Australian Exporters – You’re on your own!

Key Points:

  • Australian Commission of Audit recommends abolition of Austrade and EFIC.
  • The recommendations of the Commission on trade and investment are wholly unsupported by the reasons provided.
  • The Government’s acceptance of these recommendations would undermine massive strides forward in engaging SMEs to export, and the Government’s commitment to ‘economic diplomacy’

The Australian Commission of Audit (CoA) – the report that will likely guide Government policy on the big decisions into the future – is scathing on the effectiveness of international trade and industry assistance bodies.

The most mind-boggling recommendations include:

  • Austrade to be gutted, and folded into the Department of Foreign Affairs & Trade
  • Abolition of the Export Finance Insurance Corporation (EFIC)

There are of course Government programs – particularly those built some time ago and never truly reformed – that could stand for some renovation. However, the CoA has taken the view that a program not functioning at its peak, should be abolished. In other words, if it’s not perfect – scrap it.

That is the wrong approach, even in a horizon-spotted fiscal crisis.

Here is what they say, and why they are wrong:

On Austrade:

CoA:

In 2011-12 Austrade was provided with funding of approximately $335 million. Austrade’s annual report indicates that in that year, its assistance led to 205 export sales ‘either under negotiation or concluded’. This does not appear to represent value for money with relatively high costs for the number of business opportunities generated. The return on investment is poor.

Response:

Increased export sales is not a metric seriously tracked by Austrade. If this were a serious measure, Austrade could easily inflate these figures by disaggregating so-called “sales” (what does this actually mean? How big are they?). Austrade offers enormous value in opening up new markets for Australian exporters – market advice, contacts and network, the imprimatur of Government – to enable companies to succeed where they otherwise wouldn’t dare venture.

Here’s a better metric – Austrade programs and services helped 4867 Australian businesses in 2012/13. That’s more than 10% of Australia’s total exporters (44,500).

Now Austrade certainly needs reforming. In particular, a stronger focus on market intelligence; bringing live actionable opportunities to companies. They can charge for this, sure, but this should be the central focus of the agency.

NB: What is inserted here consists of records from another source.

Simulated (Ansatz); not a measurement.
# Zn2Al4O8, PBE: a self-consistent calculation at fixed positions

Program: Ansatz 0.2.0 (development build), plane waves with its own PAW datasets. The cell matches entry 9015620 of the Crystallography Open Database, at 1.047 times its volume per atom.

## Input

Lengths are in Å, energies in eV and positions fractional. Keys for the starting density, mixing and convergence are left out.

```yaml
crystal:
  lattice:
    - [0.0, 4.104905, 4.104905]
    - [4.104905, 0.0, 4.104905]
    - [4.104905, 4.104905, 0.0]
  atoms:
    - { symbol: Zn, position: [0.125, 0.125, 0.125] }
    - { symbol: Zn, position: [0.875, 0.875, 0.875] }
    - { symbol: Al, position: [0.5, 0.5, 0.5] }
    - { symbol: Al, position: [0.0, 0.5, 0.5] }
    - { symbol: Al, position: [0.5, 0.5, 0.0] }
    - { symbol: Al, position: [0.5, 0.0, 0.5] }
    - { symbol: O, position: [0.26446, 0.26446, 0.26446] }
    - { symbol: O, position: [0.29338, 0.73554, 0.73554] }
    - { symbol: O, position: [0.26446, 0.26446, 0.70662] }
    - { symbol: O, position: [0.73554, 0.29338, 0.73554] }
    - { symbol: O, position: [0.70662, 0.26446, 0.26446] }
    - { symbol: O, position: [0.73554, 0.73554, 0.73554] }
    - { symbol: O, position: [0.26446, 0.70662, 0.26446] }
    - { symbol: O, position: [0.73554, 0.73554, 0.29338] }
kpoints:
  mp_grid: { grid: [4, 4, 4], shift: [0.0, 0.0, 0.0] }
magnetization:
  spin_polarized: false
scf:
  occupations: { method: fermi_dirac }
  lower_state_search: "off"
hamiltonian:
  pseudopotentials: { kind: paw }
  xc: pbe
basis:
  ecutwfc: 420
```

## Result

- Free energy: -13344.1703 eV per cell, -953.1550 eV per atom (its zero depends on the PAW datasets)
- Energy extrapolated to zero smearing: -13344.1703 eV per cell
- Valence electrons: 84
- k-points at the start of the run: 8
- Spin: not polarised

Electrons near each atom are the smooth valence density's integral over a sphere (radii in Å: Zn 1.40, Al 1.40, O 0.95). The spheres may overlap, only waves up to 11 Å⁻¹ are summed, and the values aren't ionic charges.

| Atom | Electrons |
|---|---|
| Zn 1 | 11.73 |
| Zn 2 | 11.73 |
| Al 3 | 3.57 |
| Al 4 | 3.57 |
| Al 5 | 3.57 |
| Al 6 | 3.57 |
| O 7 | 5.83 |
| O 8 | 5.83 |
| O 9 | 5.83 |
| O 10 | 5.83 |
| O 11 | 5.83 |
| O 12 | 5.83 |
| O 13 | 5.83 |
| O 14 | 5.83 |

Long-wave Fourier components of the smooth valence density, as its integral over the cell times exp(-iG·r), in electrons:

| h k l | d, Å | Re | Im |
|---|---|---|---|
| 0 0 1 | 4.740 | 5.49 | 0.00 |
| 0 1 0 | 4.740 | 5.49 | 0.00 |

If the CoA gets its way, the Austrade baby will be thrown out with the bathwater. The Abbott Government has emphasised its focus on economic diplomacy. A great way to backtrack on this important commitment would be to adopt this recommendation.

On EFIC:

CoA:

…”Virtually all of Australia’s exports by volume and value take place without EFIC’s assistance. Support provided by EFIC has mostly been directed at a small number of large businesses, including major resource projects.”

Response:

EFIC has undergone significant reforms in the past few years. It could well have been said, in the past, that it was focussed on the bigger end of town. There’s actually nothing intrinsically wrong with that – and it follows the model adopted by equivalent Export Credit Agencies in the OECD.

In fact, EFIC has been growing its offering to SMEs dramatically in the last few years. Out of 168 ‘facilities’ totalling over half a billion dollars in 2013 – 135 of these were to SME clients. Moreover, EFIC actually made a $23m profit in 2013. Imagine that – a Government agency that makes a profit, while providing support to hundreds of Australian businesses seeking to export.

EFIC has only recently unveiled a new product offering guarantees for Australian companies that want to expand offshore. Anyone who has ever asked their local bank to extend facilities for a new foreign facility will know how difficult the conversation can be – particularly for SMEs. And it rarely ends with a cheque. EFIC has recognised this – adapted, and now seeks to solve this market failure.

EFIC, too, needs reform. Importantly, its scope of activities is limited to solving market failures. It cannot act as a lender to Australian companies in their export or foreign investment activities. This cuts the body off at its knees.

EFIC needs to expand, not be abolished. A decision to abolish a profitable Government agency that supports Australian exporters should be politically difficult. Hopefully, we will all see sense.

How Should the Government Respond?

Much more could be said about the CoA’s approach to international trade and investment. The proposed slash and burn of export programs will take us back to the 1970s, when large companies closed trade deals at diplomatic champagne receptions – and SMEs were not expected to imagine a customer outside of Australia. Our economic diplomats – however many remain – would be the laughing stock of the OECD.

A Government serious about growing Australia’s exports – being a food bowl to Asia, supplying an emergent China with high value-add services, attracting foreign students and tourists – will not abolish Austrade or EFIC. They will seek to reform, reprioritise and re-energise them. We cannot abolish all that is imperfect. Let’s hope these two recommendations – and the broad attempt to eviscerate Australian trade programs – are not taken seriously by a Government committed to serious export growth.